Companies are always on the lookout for talented people. In this interview series, we talk to seasoned HR professionals to pick their brains for ideas and insights on finding the right talent for our organizations.
Hi Kirsten, welcome to the series! Before diving in, our readers would love to get to know you. Can you tell us the backstory about what brought you to this specific career path?
My career journey started fresh out of high school with a temporary front desk position with a federal contractor in the early 1990s. From there, I ended up teaching myself to code and wrote a small component of a remote profile maintenance application.
Next, I transitioned into a helpdesk role that eventually led to building and managing desktop support teams, both at an ecommerce start-up and then a local municipality.
Fast forward to early 2000, and I combined my love for technology and team building by going into technical recruiting where I have remained ever since.
I always ended up leading initiatives and programs with a focus on process, which naturally led me into management roles. Who knew that my pesky need to “fix things” would turn out to be one of my superpowers?
In 2016, I took on the role of Director of Recruiting at Novetta, later acquired by Accenture Federal Services, where I now run the National Security Portfolio recruiting team and assist the greater Accenture Federal Services recruiting program with overall process improvement and re-design.
It’s said that our mistakes can be our greatest teachers. Can you share a story about the funniest mistake you made when you first started and what you learned from it?
Picture me, attending my first-ever security conference in 2010. This was my chance to get to know and engage with the community I was recruiting in.
I met and connected with some folks and ended up following them around the rest of the weekend, from session to session.
We wound up in a penthouse suite where the press was interviewing people conducting a technical demo, and folks were chatting in small groups. I walked up to two people who were talking and causally said to one of them, “Hi, I’m Kirsten. You look familiar.” He politely nodded and kept talking, so I took the hint that my icebreaker wasn’t successful and walked away.
Turns out, he was the founder of not only the conference I was attending but another giant conference; and was a famous person in Infosec. Hence, I suppose, that’s why he looked familiar!
Lesson learned—do your research and know before you go! Lucky for me, and a testament to the character of the individual, I was not called out for my embarrassing social blunder.

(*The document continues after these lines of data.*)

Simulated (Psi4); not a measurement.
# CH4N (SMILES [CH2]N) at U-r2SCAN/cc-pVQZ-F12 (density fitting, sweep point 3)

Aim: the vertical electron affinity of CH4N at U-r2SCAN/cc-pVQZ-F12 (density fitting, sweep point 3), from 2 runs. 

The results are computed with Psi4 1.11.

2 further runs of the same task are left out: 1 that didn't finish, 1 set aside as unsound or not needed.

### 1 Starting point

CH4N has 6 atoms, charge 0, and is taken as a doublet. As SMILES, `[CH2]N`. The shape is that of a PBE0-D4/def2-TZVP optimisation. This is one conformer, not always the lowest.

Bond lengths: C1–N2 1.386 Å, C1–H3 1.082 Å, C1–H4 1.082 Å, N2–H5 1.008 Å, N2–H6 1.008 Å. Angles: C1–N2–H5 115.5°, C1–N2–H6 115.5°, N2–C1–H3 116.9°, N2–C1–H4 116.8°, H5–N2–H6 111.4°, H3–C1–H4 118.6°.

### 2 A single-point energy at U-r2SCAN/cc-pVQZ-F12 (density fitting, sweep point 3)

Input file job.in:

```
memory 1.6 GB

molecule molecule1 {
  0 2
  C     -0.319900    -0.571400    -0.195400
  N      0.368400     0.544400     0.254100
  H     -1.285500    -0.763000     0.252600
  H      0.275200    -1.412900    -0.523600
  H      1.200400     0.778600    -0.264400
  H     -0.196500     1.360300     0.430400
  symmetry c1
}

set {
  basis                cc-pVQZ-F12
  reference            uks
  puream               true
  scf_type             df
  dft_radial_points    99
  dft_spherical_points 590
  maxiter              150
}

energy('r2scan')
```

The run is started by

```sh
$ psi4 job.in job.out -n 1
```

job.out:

Can you please give us your favorite "Life Lesson Quote" and how that was relevant to you in your life?
I was fairly new to an organization and was just assigned to a new boss. I was leading a small team of recruiters and a new requirement had them stumped. I ended up fulfilling the requirement myself and reported it to my boss during our next weekly check-in. Instead of congratulating me as I expected, he said “It’s not your job to be a hero.”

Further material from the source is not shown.